Bulgarian Prime Minister Boiko Borissov said on January 6 2013 that members of the country’s centre-right ruling party GERB had been ordered to vote no in a referendum on further development of Bulgaria’s nuclear power station capacity.
The January 27 2013 referendum is a sequel to a major national political drama around the future of the long-planned Belene nuclear power station.
Bulgaria has a nuclear power station at Kozloduy, of which four units were shut down as a condition for the country’s admission in 2007 to the European Union.
Plans for a new power station at Belene on the Danube have been on the drawing board since the communist era, and after a hiatus, were revived by the Saxe-Coburg administration in 2003. However, driven the threatened financial burden and a lack of serious investment, Borissov’s GERB Cabinet said in March 2012 that it was drawing a line under the project.
The saga took a new twist when a mystery investor, said to be a US company but with significant links to Bulgarian figures who have advocated the continuation of Russian-linked Belene, emerged. Through the summer of 2012, the opposition Bulgarian Socialist Party gathered signatures for a national referendum on reviving Belene.
The referendum is to be held, although the specific mention of Belene has been excised from the question, which is about the general principle of further development of nuclear power capacity in Bulgaria.
“As far as the referendum is concerned, my instruction to the party will be to say no,” Borissov told a local television station on January 5.
“No, no, no – I say it clearly. Speaking outside the referendum, we back the idea for construction of a seventh reactor at the already existing Kozloduy NPP,” Borissov said.

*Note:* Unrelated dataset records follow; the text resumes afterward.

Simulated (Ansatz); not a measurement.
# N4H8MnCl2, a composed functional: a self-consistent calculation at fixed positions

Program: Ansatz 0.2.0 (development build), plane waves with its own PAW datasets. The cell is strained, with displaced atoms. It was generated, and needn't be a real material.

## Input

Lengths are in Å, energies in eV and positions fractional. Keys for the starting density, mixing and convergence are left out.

Sergei Stanishev, former prime minister and leader of the opposition socialist party, reacted by saying that GERB did not want new nuclear energy and wanted Bulgaria’s electricity price to be determined by renewable energy “which is much pricier,” he said.
Opinion poll suggest that most Bulgarian support further development of nuclear energy. Belene has long been controversial not only for its Russian links but also because the proposed site for development is regarded by anti-nuke lobbyists as seismologically unsound.